Oklahoma out to make Big 12, entire nation 'take notice'

Oklahoma out to make Big 12, entire nation 'take notice'

Published Oct. 28, 2014 10:04 a.m. ET

NORMAN, Okla. – On the surface, Lon Kruger may not be the world’s most charismatic dude. The fourth-year Oklahoma coach is not the type who’ll throw his suit jacket after a bad call. He doesn’t run his practices like a 62-year-old grizzled, crusty veteran who has been a head coach in college and the NBA for 31 of the past 32 seasons; instead, he runs them like an enthusiastic, incessantly positive young coach, with group huddles every few minutes or so -- quick, encouraging teaching moments before getting back to work.

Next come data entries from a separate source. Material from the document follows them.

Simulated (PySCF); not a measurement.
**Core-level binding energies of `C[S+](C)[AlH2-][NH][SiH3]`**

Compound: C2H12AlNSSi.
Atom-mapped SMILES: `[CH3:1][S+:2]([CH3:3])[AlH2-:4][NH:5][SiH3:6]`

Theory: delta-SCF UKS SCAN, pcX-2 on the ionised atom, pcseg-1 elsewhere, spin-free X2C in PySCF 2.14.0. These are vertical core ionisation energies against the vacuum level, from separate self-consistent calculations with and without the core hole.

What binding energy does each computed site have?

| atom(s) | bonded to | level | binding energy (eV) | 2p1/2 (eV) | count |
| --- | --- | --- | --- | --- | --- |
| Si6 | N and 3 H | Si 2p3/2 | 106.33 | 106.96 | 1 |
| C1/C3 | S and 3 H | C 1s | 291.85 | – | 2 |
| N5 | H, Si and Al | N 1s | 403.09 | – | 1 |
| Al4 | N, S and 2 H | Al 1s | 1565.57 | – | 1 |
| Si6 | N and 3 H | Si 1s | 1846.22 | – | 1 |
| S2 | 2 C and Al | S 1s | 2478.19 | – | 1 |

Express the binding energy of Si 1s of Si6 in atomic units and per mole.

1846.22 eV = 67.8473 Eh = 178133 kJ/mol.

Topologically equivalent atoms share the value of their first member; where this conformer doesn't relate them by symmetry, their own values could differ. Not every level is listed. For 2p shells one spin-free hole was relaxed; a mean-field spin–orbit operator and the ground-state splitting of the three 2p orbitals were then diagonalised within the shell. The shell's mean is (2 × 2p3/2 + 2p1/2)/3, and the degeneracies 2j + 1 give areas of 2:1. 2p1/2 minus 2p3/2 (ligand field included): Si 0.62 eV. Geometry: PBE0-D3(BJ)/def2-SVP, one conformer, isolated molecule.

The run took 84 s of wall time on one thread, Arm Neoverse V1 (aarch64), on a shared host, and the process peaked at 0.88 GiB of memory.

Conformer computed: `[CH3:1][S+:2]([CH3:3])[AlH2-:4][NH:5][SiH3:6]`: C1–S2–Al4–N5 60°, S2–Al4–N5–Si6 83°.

He is a kind, smiling, understated Midwesterner who, on a recent afternoon in his office at the Lloyd Noble Center answered pretty much every one of my questions with a sports cliché: “There’s nothing like experience,” he said, speaking of how his team returns four of five starters from last season. “You always want to do more,” he told me about his disappointment at the Sooners’ loss to 12-seed North Dakota State in last season’s NCAA tournament. “You lose in the first round, the Sweet 16, the Elite Eight, it all hurts.”

But stare past the surface of Lon Kruger and, just as with Oklahoma’s fly-under-the-radar basketball program, there’s more here than meets the eye. He’s a man who, after graduating from Kansas State as a two-time Big 8 player of the year, had a tryout with the Detroit Pistons, was drafted by two Major League Baseball teams and was invited to the Dallas Cowboys rookie camp. He’s a coach who might not garner the headlines but who among his contemporaries is universally respected. He’s a name that isn’t on the top of the tongue in “best coaches” arguments, but he has has 537 career wins – more than Bill Self, Tubby Smith, Tom Izzo and Billy Donovan – and has often done it at schools that weren’t in great spots when he arrived.

It’s a perfect match between a coach and a school, a place where the basketball program is forever overshadowed by football. I’m guessing that you wouldn’t have guessed Oklahoma ranks ninth nationally in NCAA tournament appearances since 1983, with 24 – tied with Michigan State, one more than UCLA.  This year’s team ought to make a serious run in a stacked Big 12 at ending Kansas’ 10-year streak of regular-season championships. It’s a program that, despite being a dark-horse Final Four team for lots of pundits this season, still has adopted a marketing slogan this season that seems as much directed to its own fans as to the bigger national landscape.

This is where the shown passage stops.